Gary Bowser, Former Nintendo Hacker, Released From Prison
Gary Bowser, who was indicted in 2020 and sentenced in 2021 to 40 months in prison for being a part of a hacking ring known as Team Xecuter, has been released.
Team Xecuter was a Nintendo hacking group whose activities included selling chips that allowed users to play in pirated games. Though Bowser played a relatively smaller role in the hacking operations compared with the other members of the ring (Max Louarn and Yuanning Chen), he was the only one who was tried and convicted in the US. Bowser was charged with 11 felonies: wire fraud, conspiracy to circumvent technological measures, trafficking in circumvention devices, and conspiracy to commit money laundering.
The piracy and hacking operations cost Nintendo more than $65 million over a decade-long period of time, it was determined.

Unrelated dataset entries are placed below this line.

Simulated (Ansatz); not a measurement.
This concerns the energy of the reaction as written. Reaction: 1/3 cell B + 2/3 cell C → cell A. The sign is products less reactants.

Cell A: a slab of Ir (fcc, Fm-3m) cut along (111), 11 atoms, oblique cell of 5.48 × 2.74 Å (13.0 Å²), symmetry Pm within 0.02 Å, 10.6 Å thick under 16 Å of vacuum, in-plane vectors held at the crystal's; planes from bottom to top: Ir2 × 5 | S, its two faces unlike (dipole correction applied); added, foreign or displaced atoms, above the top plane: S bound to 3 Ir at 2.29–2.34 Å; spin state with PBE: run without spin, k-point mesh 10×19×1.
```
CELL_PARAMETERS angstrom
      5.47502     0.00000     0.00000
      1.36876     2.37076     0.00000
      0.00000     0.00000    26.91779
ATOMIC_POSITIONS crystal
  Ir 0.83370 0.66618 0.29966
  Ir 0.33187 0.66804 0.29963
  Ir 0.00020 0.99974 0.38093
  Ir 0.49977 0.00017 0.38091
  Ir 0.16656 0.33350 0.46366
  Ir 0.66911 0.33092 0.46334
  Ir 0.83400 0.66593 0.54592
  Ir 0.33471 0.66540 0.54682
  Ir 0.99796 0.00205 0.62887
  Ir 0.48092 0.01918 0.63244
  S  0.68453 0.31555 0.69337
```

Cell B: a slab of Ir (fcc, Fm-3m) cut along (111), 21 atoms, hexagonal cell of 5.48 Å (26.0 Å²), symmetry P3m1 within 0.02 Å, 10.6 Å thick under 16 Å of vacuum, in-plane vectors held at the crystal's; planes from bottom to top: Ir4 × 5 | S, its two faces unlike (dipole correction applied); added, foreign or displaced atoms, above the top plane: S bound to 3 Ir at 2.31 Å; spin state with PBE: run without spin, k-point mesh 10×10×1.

After pleading guilty to two of the charges, Bowser was fined $14.5 million and sentenced, but he is being released early due to good behavior. He has paid just $175 of the fine from his time in prison, with the help of his prison library job, meaning he still has a long way to go, to say the least. Until the full amount of his fine is paid off, his pay will continue to be docked — although only 25% to 30% can be docked at a time, as per his agreement with Nintendo.
The extremity of Bowser’s sentence comes from the intended message to deter other hackers from committing similar crimes. “It’s the purchase of video games that sustains Nintendo and the Nintendo ecosystem, and it is the games that make the people smile,” Nintendo lawyer Ajay Singh told the court back in 2022. “It’s for that reason that we do all we can to prevent games on Nintendo systems from being stolen.”